Mariadb replication issues

mariadbreplication

First, I am not a DBA. Second, the person who set up mariadb left company recently.

On a corporate system, we have mariadb 5.5.2 running on two Dell servers, CentOS 7.3. Servers are about 16 months old. Never rebooted until July 2017. Noticed after that that data from server 1 (master) was not updating on server 2, which is slave. Missing some rows.

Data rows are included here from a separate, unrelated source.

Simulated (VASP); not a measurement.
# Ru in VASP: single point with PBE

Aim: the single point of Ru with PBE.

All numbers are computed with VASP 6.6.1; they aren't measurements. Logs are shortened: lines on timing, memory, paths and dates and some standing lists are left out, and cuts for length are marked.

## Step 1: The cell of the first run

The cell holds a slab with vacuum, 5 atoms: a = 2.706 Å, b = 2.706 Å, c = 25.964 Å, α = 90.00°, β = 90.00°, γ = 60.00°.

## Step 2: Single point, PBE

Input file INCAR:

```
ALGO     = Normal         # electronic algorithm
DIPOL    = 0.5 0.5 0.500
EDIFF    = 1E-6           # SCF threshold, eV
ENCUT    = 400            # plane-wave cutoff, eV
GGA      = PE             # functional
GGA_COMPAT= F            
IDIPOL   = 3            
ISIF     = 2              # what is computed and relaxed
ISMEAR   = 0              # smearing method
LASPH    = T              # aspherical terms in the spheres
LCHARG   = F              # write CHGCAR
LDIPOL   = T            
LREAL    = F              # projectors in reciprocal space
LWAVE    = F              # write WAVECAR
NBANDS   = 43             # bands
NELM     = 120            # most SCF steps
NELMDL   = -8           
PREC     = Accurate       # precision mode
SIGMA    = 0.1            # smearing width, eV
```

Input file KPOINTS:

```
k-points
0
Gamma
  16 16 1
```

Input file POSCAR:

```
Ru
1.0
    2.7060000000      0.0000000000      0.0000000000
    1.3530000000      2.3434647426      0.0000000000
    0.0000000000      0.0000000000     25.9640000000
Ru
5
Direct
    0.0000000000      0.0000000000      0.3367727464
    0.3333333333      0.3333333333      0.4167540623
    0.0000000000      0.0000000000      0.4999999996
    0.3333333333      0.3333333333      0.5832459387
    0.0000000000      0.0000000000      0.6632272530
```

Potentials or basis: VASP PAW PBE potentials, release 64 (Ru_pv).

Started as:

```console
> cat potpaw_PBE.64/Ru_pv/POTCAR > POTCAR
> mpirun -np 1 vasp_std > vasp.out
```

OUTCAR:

Following notes on mariadb replication here: https://mariadb.com/kb/en/the-mariadb-library/setting-up-replication/

Can connect slave server 2 to master server 1 with this:

CHANGE MASTER TO
MASTER_HOST='SOMEIP',       
MASTER_USER='esg',       <<< -- replication user, i think
MASTER_PASSWORD='*********',                
MASTER_PORT=3306,
MASTER_LOG_FILE='mysql-bin.000012', 
MASTER_LOG_POS=5067,
MASTER_CONNECT_RETRY=10;

On server 2, SHOW SLAVE STATUS shows a connection to the master SOMEIP.

When I run this command, from the link above:

GRANT REPLICATION SLAVE ON *.* TO esg;

I get:

ERROR 1045 (28000): Access denied for user 'esg'@'localhost' (using password: YES)

Running same command on master server 1 as --skip-grant-tables, user root, says operation not permitted under skip-grant-tables.

Wondering which way to go here. esg is only user I know about.


I set up replication with these directions:

http://www.techrepublic.com/article/how-to-set-up-database-replication-with-mariadb/

Currently see this on slave:

Slave_IO_State: Waiting for master to send event.

All other variables like Seconds_Behind_Master=0 look good. Slave_SQL_Running, Slave_IO_Running are YES. Never see replication tables/databases on slave.

Why do tutorials say to copy databases from master to slave? Replication should handle this.

Background

Added configurations for bind-address=0.0.0.0 to master/slave on both master and slave and create unique user ids for each of two affected servers. Get master_log_pos and master_log_file from master. Run these commands:

GRANT REPLICATION SLAVE ON *.* TO root;
​GRANT ALL PRIVILEGES ON *.* TO 'root'@'someIP' IDENTIFIED BY 'somePassword' WITH GRANT OPTION;

On slave, connect to master with command like this:

CHANGE MASTER TO MASTER_HOST='SOMEIP', MASTER_USER='esg',    
MASTER_PASSWORD='*********', MASTER_LOG_FILE='master1-bin.000012',MASTER_LOG_POS=5067;
START SLAVE;

Best Answer

If the esg user was already used for replication, you shouldn't need to grant privileges again. Login to the master server with he esg user, and execute show grants. This will confirm whether or not the esg user has REPLICATION SLAVE privilege.

If you don't already have it, get the root password set to something you know. That will be helpful for troubleshooting and setup/resync.

If you are unsure of the replication state, execute SHOW SLAVE STATUS and check the fields SLAVE_SQL_Running and SLAVE_IO_Running. If either of those are NO, then check the status for Error messages and #'s. If Replication is down, then that may be a cause of missing data.

If your SLAVE threads are running, check Seconds_Behind_Master. If that is not 0 (or something relatively close to 0), then your slave is behind, and that could be the missing data.

If the slave is up to date, and your missing some data, another possible cause is that another user with write privileges accidentally inserted/updated/deleted on the Slave instead of the master. Yes, this does happen.

Another possibility is data inconsistency from using Statement Based Replication, as opposed to Row Based Replication. Check show global variable like 'bingo_format' to determine if you're using statement or row based replication.

Beyond that, you might need to break your question down a bit more to understand what you're doing (rebuilding rep, vs restarting) and focusing in on one piece at a time.